How to use Swin and Donut models with Bumblebee?

I am trying to add Swin model to Bumblebee as a first step for adding Donut which uses Swin transformer as an encoder. Mostly I use analogy with existing ViT model (because I couldn’t find any manual how to add model to Bumblebee).

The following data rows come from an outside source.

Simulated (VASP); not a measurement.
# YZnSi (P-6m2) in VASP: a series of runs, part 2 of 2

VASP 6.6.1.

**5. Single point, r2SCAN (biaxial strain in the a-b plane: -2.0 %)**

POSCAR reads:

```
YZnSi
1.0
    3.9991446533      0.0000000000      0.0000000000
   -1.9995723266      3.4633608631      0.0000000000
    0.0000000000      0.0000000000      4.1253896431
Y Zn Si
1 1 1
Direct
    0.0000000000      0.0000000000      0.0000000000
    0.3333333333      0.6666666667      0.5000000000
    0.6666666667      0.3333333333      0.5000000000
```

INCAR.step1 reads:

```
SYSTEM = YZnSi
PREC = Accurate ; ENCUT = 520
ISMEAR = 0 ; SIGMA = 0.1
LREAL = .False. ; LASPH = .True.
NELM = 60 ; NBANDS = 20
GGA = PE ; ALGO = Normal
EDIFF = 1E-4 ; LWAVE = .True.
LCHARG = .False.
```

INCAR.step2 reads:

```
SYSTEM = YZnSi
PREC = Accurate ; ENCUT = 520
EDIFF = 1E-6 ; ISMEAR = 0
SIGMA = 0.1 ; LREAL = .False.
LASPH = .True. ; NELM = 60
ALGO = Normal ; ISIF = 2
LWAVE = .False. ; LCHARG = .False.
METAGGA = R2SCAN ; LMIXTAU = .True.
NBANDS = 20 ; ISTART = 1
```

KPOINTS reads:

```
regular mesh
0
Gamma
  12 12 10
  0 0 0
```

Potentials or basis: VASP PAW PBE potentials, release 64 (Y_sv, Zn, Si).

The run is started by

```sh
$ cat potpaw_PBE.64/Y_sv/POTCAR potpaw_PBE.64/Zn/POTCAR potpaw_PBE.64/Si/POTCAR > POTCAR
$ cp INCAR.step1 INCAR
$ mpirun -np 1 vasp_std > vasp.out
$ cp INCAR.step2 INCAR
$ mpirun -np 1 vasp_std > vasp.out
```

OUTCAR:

When I try to load the model with Bumblebee.load_model I get an error

08:32:20.344 [debug] Axon finished graph traversal in 0.1ms
Bug Bug ..!!** (Axon.CompileError) exception found when compiling layer Axon.Layers.add/2 named add_3:
                                                                                                                                                                                                            
    ** (ArgumentError) cannot broadcast tensor of dimensions {1, 9216, 256} to {1, 9216, 128}
        (nx 0.7.1) lib/nx/shape.ex:345: Nx.Shape.binary_broadcast/4
        (nx 0.7.1) lib/nx.ex:5407: Nx.devectorized_element_wise_bin_op/4
        (elixir 1.16.0) lib/enum.ex:2528: Enum."-reduce/3-lists^foldl/2-0-"/3
                                                                                                                  
The layer was defined at:
                                                                                                                                                                                                            
    (axon 0.6.1) lib/axon.ex:344: Axon.layer/3
    (bumblebee 0.5.3) lib/bumblebee/layers/transformer.ex:513: Bumblebee.Layers.Transformer.block_impl/4
    (bumblebee 0.5.3) lib/bumblebee/layers/transformer.ex:479: Bumblebee.Layers.Transformer.block/2
    (bumblebee 0.5.3) lib/bumblebee/vision/swin.ex:265: Bumblebee.Vision.Swin.layer/4
    (bumblebee 0.5.3) lib/bumblebee/vision/swin.ex:238: anonymous fn/4 in Bumblebee.Vision.Swin.encoder/3
    (elixir 1.16.0) lib/enum.ex:4391: Enum.reduce_range/5

Obviously I am missing a layer that will make shapes compatible but I cannot find where in the model structure this error happens. Namely if I add IO.inspect parts in the code I get following:

layer_0: {#Axon<
   inputs: %{"pixel_values" => {1, 384, 384, 3}}
   outputs: "encoder.block_4.output_norm"
   nodes: 51
 >,
 #Axon<
   inputs: %{"pixel_values" => {1, 384, 384, 3}}
   outputs: "dropout_1"
   nodes: 32
 >,
 #Axon<
   inputs: %{}
   outputs: "none_0"
   nodes: 1
 >,
 #Axon<
   inputs: %{"pixel_values" => {1, 384, 384, 3}}
   outputs: "custom_0"
   nodes: 25
 >,
 #Axon<
   inputs: %{}
   outputs: "none_0"
   nodes: 1
 >}

which is the structure of the layer but obviously it does not have any information about output dimension of each layer.

I tried to attach Axon hook but without success. My guess is that it works after the model has been loaded and due to the above error I cannot use it.

Is there a way I can get output dimension of each step so I can identify where error happened?

Hey @bosko. For the Axon hook you probably used Nx.Defn.Kernel.print_value, which prints the actual value after everything is compiled and actually runs. You can inspect the shape at compilation time using print_expr:

hidden_state
|> Axon.nx(fn x ->
  Nx.Defn.Kernel.print_expr(Nx.shape(x))
  x
end)

In the corresponding hf/transformers Python code you can use print(x.shape) to compare.

That’s exactly what I was looking for. Thanks!